GDC Day 1

So, I’m going to the Game Developers Conference this year for two days. Today was the first. I went to a talk by Ken Levine, creative director of Bioshock, called “Empowering Players to Care About Your Stupid Story.” It was a great talk – insightful, engaging, and often funny. More, he vindicated a lot of my positions on story in the game I’m currently working on. I wish the project lead had been there, but it’s nice to know that I can now back up a lot of my arguments with the opinions of one of gaming’s most respected writers.

I also went to the Microsoft Keynote, which was interesting for only two reasons:

  1. The XNA Creators Club can now publish to Live Arcade. This is astonishing news, honestly, and makes a sort of hobby game development project much more likely to actually get into the hands of players. I’m really quite excited about this.
  2. Gears of War 2 was officially announced.

Point 2 is really a foregone conclusion, but the first game was fun, so hooray for more of (roughly) the same. After that, I went to a talk by Rob Pardo, who is one of the most influential and important people in the industry – basically the guy who’s running the show from a design side for World of Warcraft and Starcraft 2. The talk was about Blizzard’s approach to designing multiplayer games, and while interesting, it was a little on the dry side.
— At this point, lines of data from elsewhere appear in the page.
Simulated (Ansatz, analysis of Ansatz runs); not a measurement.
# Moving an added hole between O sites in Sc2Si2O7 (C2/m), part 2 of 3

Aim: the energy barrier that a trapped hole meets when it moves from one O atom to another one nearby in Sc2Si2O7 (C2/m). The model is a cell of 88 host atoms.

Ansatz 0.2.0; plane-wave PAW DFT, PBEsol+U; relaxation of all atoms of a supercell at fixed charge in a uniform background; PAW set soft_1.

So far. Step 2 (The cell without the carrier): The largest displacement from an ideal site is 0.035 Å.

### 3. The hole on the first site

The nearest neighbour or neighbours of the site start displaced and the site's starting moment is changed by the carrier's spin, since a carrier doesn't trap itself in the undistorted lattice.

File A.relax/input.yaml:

After that, I went to lunch, where I met a couple MIT alum developers, including Steve Meretzky, who wrote the classic text adventure Planetfall, one of the first games that people regularly say moved them to tears. After lunch, I went to what I thought would be an interesting talk – Marc Laidlaw, the lead writer on Half Life 2, Steve Meretzky, and Ken Rolston, the lead writer on Oblivion, as well as some guy from Midway. The talk was “Stories Best Played,” and given that panel’s credentials, should have been a mindblowing roundtable about creating stories that are ideally suited to the medium. Instead, it was a roundtable talking about games with great stories – Loom, Planescape Torment, Thief, The Fool’s Errand, Ico, Bioshock, Phoenix Wright, and The Chronicles of Riddick: Escape from Butcher Bay.

This talk ended up basically being the people talking about why they picked a particular game, and then the other people saying that they liked it or didn’t. It was surprising, crushingly uninteresting. Given that I’d just been talking to Steve Meretzky, and found him quite engaging and funny, the talk was a complete letdown – particularly with Laidlaw and Rolston present as well (though Ken Rolston is pretty damned funny).

After that, I had a splitting headache, turned in my pass at my company’s booth so someone could use it tomorrow to attend talks, and then boogied on out of there.

When I came home, the kitchen had been drywalled, which totally blows my mind. Pics will be posted soonish – aside from the teardown, this is the first time it’s actually looked… different.

One comment

  1. hapacheese says:

    Given my position, it’s always hard to justify going to those specific talks. I mean, it helps me have a deeper understanding into the creators’ minds, but I can’t actually actively do anything with that knowledge, except when giving feedback to producers. Still, sounds like it was at least a little interesting.